Th philosopher Henri Bergson wrote a book called “The Two Sources of Morality and Religion” in which he distinguishes between “Static/closed” morality and religion and “dynamic/open” morality and religion.
The latter type of religion has very little visibility these days.
The final panel would make a cracking good T-shirt.
Reminds me of that quote supposedly by Mark Twain: Faith is believing in something you know ain’t so.
Wonderful toon.
I doubt, however, that many religious would admit to those statements in panel 2.
C. S. Lewis argues somewhere (in a talk called something like “On Obstinacy in Belief”) that faith can be rational based on previous experience. For instance you have faith that your friend will make a difficult journey to be with you tonight, not because you have any present evidence for that proposition but because you know your friend from previous experience.
Of course this begs the question: do we, in fact, have any previous experience of God?

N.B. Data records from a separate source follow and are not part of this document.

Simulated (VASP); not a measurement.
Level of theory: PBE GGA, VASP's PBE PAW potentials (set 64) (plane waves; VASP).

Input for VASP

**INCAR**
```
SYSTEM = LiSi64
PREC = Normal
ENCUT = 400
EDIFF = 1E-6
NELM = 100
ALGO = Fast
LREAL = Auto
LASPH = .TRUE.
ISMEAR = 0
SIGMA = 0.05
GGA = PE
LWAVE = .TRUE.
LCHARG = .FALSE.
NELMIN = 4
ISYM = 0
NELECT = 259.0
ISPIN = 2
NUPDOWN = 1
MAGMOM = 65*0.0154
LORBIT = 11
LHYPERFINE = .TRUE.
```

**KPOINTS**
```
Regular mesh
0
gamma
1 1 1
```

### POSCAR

That seems to me to be mixing up faith with induction. When you take your knowledge of past empirical experiences and apply it to some unknown situation or future prediction, that’s generally considered induction, not faith. I don’t need faith to think the sun will rise tomorrow, or that commute traffic will be bad, or that a friend I know from past experience to be punctual will make a meeting on time. Sure, in each case I’m making a prediction of the future which I do not technically know will come to pass. But the basis of such beliefs isn’t faith, its induction.
Or abduction, or sometimes, deduction. (With moral certainty on the premisses.)